The best I can say about the fires in the Palisades is that we now have this golden opportunity. We are on the precipice. We have a moment in time where we can quote, unquote, flip our state. And I don’t mean make it a red state. I mean get rid of what is ruining our state. Get rid of it. Stop voting for people that are self-serving and trying to get reelected.

I think we have to all come together, and this is going to include people on the left and people on the right. One of the things I’ve discovered about being a Palisadian is that we’re not a divided group. I’ve talked to so many people in the Pacific Palisades, some deep blue Democrats. I’m not saying that they’re not.

There are lots of deep blue Democrats. I used to be one, but that’s not what it’s about. What I mean, we’re not divided, we all want the same things. We want fiscal responsibility in Sacramento. I can tell you that. There’s no question about it, and we want safety in our streets. We don’t want to be fighting, and crime, and homelessness, and stores that are closing, and people that are driving through our town stealing that don’t belong there, and not being able to do anything about it.

We don’t want that. And the other thing we want more than anything is economic development. We want true economic development, but economic development in our towns with the people that live in our towns. We don’t want economic development from the outside, groups that are coming in and taking advantage, and that’s what we’re getting. Because Sacramento is so oppressive with its rules and its new legislation and its crazy bills that it passes.
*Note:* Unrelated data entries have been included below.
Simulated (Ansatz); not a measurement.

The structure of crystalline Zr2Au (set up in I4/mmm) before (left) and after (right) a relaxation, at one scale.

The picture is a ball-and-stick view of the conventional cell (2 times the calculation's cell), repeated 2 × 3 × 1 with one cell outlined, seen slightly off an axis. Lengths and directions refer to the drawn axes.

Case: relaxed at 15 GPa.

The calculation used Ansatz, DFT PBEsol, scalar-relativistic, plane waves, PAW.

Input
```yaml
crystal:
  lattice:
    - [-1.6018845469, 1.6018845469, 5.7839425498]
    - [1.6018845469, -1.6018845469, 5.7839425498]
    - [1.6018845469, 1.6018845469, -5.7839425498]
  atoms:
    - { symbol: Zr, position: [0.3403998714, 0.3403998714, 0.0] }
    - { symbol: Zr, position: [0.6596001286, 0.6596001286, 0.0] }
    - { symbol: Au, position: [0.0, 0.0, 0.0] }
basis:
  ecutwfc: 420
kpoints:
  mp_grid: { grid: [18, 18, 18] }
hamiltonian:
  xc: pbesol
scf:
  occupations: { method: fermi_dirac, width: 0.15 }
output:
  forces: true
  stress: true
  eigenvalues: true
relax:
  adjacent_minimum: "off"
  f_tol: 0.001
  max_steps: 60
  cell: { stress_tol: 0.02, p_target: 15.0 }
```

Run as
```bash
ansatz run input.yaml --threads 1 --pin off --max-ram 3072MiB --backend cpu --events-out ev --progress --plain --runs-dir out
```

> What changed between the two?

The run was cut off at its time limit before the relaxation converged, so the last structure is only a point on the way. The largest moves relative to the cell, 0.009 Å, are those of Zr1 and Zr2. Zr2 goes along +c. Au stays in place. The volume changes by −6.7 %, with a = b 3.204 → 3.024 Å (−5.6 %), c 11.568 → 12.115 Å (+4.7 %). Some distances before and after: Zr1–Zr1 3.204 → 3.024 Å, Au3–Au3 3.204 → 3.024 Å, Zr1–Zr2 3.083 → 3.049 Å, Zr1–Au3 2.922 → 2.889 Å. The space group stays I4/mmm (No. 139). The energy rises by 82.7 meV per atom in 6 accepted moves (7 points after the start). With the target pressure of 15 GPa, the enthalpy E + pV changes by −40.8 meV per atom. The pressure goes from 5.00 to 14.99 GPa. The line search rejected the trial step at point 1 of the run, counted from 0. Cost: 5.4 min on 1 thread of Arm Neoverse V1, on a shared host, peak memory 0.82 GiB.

It doesn’t consider anybody in a place like the Palisades. It doesn’t consider anybody in Malibu, or Altadena, but it also doesn’t consider even downtown. At the end of the day, they pass these bills because they owe favors to people, I guess, and they’re looking to get those favors repaid for.

How do you go about that? Well, you create an oppressive bill and you take the power away from the people in the town that live there, and that’s what they’re doing. They’re doing it with SB 79. They did it with Proposition 50, they did it with the transit districts. I could go on and on. Heck, they even did it with Prop 36, which was passed overwhelmingly, the crime bill.

They haven’t funded it. I look forward to talking to you on this podcast as we move forward, and I look forward to seeing you on Jan. 7, if you make it to the Pacific Palisades. If you don’t, and you watch a lot of podcasts about the Pacific Palisades, just remember one really good thing: everything burned down and you can see everything that they didn’t do.

The emperor truly has no clothes.

The post How California’s Incompetence After Wildfires Woke a Sleeping Giant appeared first on The Daily Signal.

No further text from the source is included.